1. The petitioner sued for a declaration that the two sale deeds which he had executed in favour of the first defendant were meant only as security for a loan of a specified sum and for recovery of possession of the plaint schedule properties, after taking an account of the receipts from the hypotheca, and setting off these against the considerations for the mortgages and for passing a decree for the surplus receipts. The execution of the two documents has been admitted. But the petitioner's case was that they were intended to operate only as securities and there were lease deeds in favour of the first defendant covering the suit properties and agreements to reconvey them to the plaintiff. In effect, the suit is one for redemption of a mortgage and for accounts. The Court below considered that the plaint impliedly asked for cancellation of the two sale deeds and directed payment of Court-fee on that basis. It also directed the petitioner to pay Court-fee on the relief for accounting under Section 33 (8) read with Section 35 on a sum of Rs. 73,000. The plaint had been valued under Section 33 (8), that is to say, Court-fee will be payable on one-fourth of the principals secured under the mortgages. The relief of accounting was valued under Section 35 (1). The petitioner being aggrieved by the orders of the Court below preferred a revision petition and also a petition to appeal in forma pauperis. When the Civil Revision Petition came up before one of us, it was directed to be posted along with the petition to be disposed of by a Bench.. This was in view of the petition to file the appeal in forma pauperis.

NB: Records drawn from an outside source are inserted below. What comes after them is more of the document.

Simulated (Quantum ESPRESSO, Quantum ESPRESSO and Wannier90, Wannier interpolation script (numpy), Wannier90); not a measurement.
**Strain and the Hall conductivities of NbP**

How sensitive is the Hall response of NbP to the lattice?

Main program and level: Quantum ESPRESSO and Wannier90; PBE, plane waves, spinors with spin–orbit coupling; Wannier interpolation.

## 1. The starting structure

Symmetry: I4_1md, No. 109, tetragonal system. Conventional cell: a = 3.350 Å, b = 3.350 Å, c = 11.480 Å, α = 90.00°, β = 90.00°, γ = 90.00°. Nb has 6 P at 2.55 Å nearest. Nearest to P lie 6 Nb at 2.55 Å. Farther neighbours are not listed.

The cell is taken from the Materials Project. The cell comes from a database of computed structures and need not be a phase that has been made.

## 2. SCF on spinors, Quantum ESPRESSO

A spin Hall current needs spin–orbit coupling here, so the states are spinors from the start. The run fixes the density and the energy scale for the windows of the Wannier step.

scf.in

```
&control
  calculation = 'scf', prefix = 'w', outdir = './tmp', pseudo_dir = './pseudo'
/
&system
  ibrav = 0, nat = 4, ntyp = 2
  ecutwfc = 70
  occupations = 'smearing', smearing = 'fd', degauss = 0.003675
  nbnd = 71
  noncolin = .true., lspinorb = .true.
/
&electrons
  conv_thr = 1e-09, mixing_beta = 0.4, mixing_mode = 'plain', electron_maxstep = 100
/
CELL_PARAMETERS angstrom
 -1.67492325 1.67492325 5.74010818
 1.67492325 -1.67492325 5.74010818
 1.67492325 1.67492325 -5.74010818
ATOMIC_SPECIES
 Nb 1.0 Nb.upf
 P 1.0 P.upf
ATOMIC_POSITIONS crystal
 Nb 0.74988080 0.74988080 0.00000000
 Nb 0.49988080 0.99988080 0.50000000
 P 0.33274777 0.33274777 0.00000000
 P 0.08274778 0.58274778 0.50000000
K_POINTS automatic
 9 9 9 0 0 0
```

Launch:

2. In our opinion, the valuation for purposes of Court-fee made by the petitioner was correct. The point turns on whether the petitioner should be deemed to have asked for cancellation of the two sale deeds. We are of the view that, having regard to the case of the petitioner, no cancellation at all need be asked for. As we mentioned, the petitioner himself admits in the plaint that the two documents were executed as sale deeds. But he alleges that they were meant to operate only as mortgages on certain terms in relation to leases and agreements to reconvey. It is obvious therefore, that if the sale deeds are cancelled, there will be then no basis for the petitioner's case that they operated only as mortgages and that as such he was entitled to redemption and the relief on accounting. This is not a case where the sale deeds operated as an impediment or obstruction to the relief of possession and accounting. On the other hand, the petitioner has to stand by the transaction but only treating them as mortgages, far from getting them cancelled, which would at once put an end to his case.
3. Our attention has, however, been invited to an order of Venkatadri, J., in C.R.P. No. 1764 of 1961. There, a son-in-law executed a sale of immoveable properties in favour of his father-in-law and later sued his brothers-in-law for redemption of the properties covered by the sale deeds as if they were only mortgages and for accounts. The learned Judge held that Court-fee was payable as if the suit was one for cancellation of the sale. With due respect, we are unable to share that view. If the sale in that case is to be cancelled, we fail to see the basis on which the prayer for redemption and for accounts can be maintained. Cancellation will at once entail dismissal of the suit. The learned Judge adverted to a number of decided cases in coming to his conclusion, but it seems to us that they were all cases in which, but for cancellation of the documents they would operate as an obstacle to the relief of possession. That, as we endeavoured to point out is not the case in the instant case, as indeed in the case before Venkatadri, J. Where, therefore, a certain document is the very basis of the plaint claim for redemption and accounts, but the prayer is based on the averment that its effect in law, in the light of facts to be established, is something different from what ex facie it purports to be, there is no need for asking for cancellation. On that view, the orders of the Court below are set aside, and treating the application to appeal in forma pauperis as an appeal and the plaintiff-appellant for the purpose of the appeal as a pauper, allow the appeal. In view of this, the Civil Revision Petition will stand dismissed, but with no costs. Since the appeal has succeeded which means the plaint has to be taken on file and proceeded with by the Court below, there need be no formality of payment of Court-fee and refund and therefore, no question of recovery of Court-fee from the petitioner in the appeal will arise. We may add that nothing we have said in our judgment should be construed as an expression of opinion on the merits of the petitioner's case in the plaint.